I've looked into similar marriage problems such as the Gale-Shapely stable marriage algorithm, but the problem I am having is that there far fewer groups than students and each group can accept multiple students.
What is the best way to implement such an algorithm to find a solution that has been optimized entirely such that there is no better arrangement of students in groups? In terms of algorithm complexity, I'm placing roughly 600 students into 10-20 groups.
NB The close votes are terribly misplaced. Algorithm choice and design to solve an ambiguous problem is absolutely part of programming.
I think you'll get farther with Minimum Weight Bipartite Matching than Stable Marriage (also called the Hungarian method or algorithm or Maximum Weight Matching, which can give you a min weight matching just by negating the weights).
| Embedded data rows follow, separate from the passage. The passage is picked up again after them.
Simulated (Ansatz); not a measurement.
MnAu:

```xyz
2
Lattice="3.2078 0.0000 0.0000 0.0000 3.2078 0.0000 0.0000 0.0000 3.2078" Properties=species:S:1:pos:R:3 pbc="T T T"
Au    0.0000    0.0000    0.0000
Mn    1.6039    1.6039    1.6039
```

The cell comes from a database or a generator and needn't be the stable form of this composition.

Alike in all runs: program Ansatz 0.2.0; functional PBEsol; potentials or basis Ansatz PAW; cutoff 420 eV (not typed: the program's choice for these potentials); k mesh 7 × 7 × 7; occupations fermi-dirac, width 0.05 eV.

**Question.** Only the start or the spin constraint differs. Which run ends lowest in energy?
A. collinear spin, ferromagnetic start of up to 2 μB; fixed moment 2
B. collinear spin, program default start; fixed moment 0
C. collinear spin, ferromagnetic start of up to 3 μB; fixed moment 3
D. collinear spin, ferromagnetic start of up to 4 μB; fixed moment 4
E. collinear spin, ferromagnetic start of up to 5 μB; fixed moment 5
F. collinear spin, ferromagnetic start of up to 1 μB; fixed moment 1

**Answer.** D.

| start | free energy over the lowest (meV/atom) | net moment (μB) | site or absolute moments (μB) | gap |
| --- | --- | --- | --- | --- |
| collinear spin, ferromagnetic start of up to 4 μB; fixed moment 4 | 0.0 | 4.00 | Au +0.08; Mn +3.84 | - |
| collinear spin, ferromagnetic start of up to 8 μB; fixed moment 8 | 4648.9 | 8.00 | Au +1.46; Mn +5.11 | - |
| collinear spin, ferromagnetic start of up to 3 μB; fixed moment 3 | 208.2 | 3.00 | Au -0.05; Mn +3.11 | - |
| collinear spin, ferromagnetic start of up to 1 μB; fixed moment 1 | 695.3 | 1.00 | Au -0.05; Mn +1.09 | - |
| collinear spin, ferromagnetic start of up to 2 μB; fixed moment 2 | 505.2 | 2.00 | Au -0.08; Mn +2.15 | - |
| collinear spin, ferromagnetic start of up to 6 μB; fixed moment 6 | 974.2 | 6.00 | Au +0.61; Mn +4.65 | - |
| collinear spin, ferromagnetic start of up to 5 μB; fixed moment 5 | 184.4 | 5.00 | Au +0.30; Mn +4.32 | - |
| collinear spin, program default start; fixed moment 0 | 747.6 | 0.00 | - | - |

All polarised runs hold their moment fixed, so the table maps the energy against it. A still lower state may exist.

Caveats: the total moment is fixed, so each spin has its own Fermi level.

You are out to match positions with students. So the two node types in the bipartite graph are these.
The simplest statement of the algorithm requires a complete weighed bipartite graph with equal numbers of nodes in each set. You can think of this as a square matrix. The weights are the elements. The rows are students. The columns are positions.
The algorithm will pick a single element from each row/column such that the sum is minimized.
#nava's proposal is basically a greedy version of MWBM that's not optimal. The true Hungarian algorithm will give you an optimal answer.
To handle the fact that you have fewer positions than students is easy. To the "real" positions add as many "dummy" positions as needed. Connect all these to all the students with super high-weight edges. The algorithm will only pick them after all the real positions are matched.
The trick is to pick the edge weights. Let's call the ordinal where a student would be considered for a position O_i for the i'th student. Then let R_ip be the ranking that the same student places on the p'th position. Finally, W_ip is the weight of the edge connecting the i'th student to the p'th position. You'll want something like:
W_ip = A * R_ip + B * O_i
You get to pick A and B to specify the relative importance of the students' preferences and the order they're ranked. It sounds like order is quite important. So in that case you want B to be big enough to completely override students' rankings.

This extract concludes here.